So much by way of explanation of the provisions of the Bill. In conclusion—

Photo of Mr William Gallacher Mr William Gallacher , Fife Western

I would just like to ask—

Photo of Sir John Anderson Sir John Anderson , Combined Scottish Universities

If the hon. Gentleman will allow me to finish, I would say in conclusion that though this Bill starts off in a rather negative manner by imposing, or appearing to impose, new restrictions on local authorities, its object is, as I have tried to make clear, and its result will be, as I believe, to afford a well-conceived measure of positive assistance to local authorities in the great task of reconstruction and redevelopment which they will have to undertake after the war. It involves what must be regarded as a notable departure from our traditional methods of Government finance, and it imposes important new duties and responsibilities upon His Majesty's Treasury. The extent of these changes is a measure of the importance which the Government attach to their proposals. They offer, I feel, a new field of fruitful co-operation between the central and local governments, and with these words I confidently commend this Bill to the favourable consideration of the House.

Photo of Mr William Gallacher Mr William Gallacher , Fife Western

One question before the Chancellor sits down. In view of recent events, can the Chancellor—

Hon. Members:

Order.

Photo of Mr James Milner Mr James Milner , Leeds South East

The Question is, "That the Bill be now read a Second time." Mr. Woodburn.

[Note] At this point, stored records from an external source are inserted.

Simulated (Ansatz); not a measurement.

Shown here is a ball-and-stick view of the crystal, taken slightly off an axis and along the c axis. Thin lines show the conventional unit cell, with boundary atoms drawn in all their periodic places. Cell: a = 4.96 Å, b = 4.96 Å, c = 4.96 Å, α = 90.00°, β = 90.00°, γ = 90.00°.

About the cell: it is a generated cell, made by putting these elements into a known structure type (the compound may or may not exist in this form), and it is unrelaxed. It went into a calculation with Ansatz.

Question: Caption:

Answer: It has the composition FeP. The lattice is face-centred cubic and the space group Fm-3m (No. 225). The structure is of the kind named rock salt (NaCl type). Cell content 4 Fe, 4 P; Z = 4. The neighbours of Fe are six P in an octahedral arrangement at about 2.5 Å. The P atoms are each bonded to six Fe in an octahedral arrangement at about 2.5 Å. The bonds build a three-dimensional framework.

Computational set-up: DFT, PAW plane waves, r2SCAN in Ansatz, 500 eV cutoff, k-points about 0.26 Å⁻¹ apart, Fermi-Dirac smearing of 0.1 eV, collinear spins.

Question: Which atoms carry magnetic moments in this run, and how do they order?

Photo of Mr William Gallacher Mr William Gallacher , Fife Western

Why not allow me to ask the question, Mr. Deputy-Speaker? The Chancellor agreed to answer my question.

Photo of Mr James Milner Mr James Milner , Leeds South East

The hon. Gentleman will have an opportunity later.

Photo of Mr William Gallacher Mr William Gallacher , Fife Western

On a point of Order, Mr. Deputy-Speaker. I rose to ask the Chancellor a question and he courteously asked me if I would hold it over until he had finished. I want to ask that question now, and the Chancellor is willing to answer it. Why am I not allowed to ask it? Why should the Chair prohibit me from asking this question?

Photo of Mr James Milner Mr James Milner , Leeds South East

Perhaps I misunderstood the hon. Gentleman. I thought he was beginning to make a speech. [HON. MEMBERS: "No."] Then it is my fault, and I am sorry.

Photo of Mr William Gallacher Mr William Gallacher , Fife Western

In view of recent events, which show us the very great need for controlling the borrowing and directing the expenditure of the local authorities in Northern Ireland, can the Chancellor tell us why Northern Ireland is excluded from this Bill? It is a very important Bill for Northern Ireland.

Photo of Sir John Anderson Sir John Anderson , Combined Scottish Universities

I can explain quite easily why Northern Ireland is excluded. Northern Ireland has a fiscal system of its own, and we do not interfere with that.

4.34 p.m.

Photo of Mr Arthur Woodburn Mr Arthur Woodburn , Clackmannan and Eastern

The House, I think, will welcome this Bill and on behalf of my hon. Friends I welcome it as a step towards the tidying up and the improvement of our general financial relationships. The money system of this country has grown up very much like Topsy, and to-day it would take a Philadelphia lawyer to know all the ramifications of modern finance. On occasion, I think the Chancellor himself has had difficulty in following some of the questions which hon. Members have wanted to raise and probe with a view to elucidating the financial system of this country. The MacMillan Committee was set up by a former Chancellor with a view to trying to put the picture in some sort of order, and, while it made great steps towards doing that, I think everyone will agree that much still remains to be done before the subject of finance is what might be called an open book.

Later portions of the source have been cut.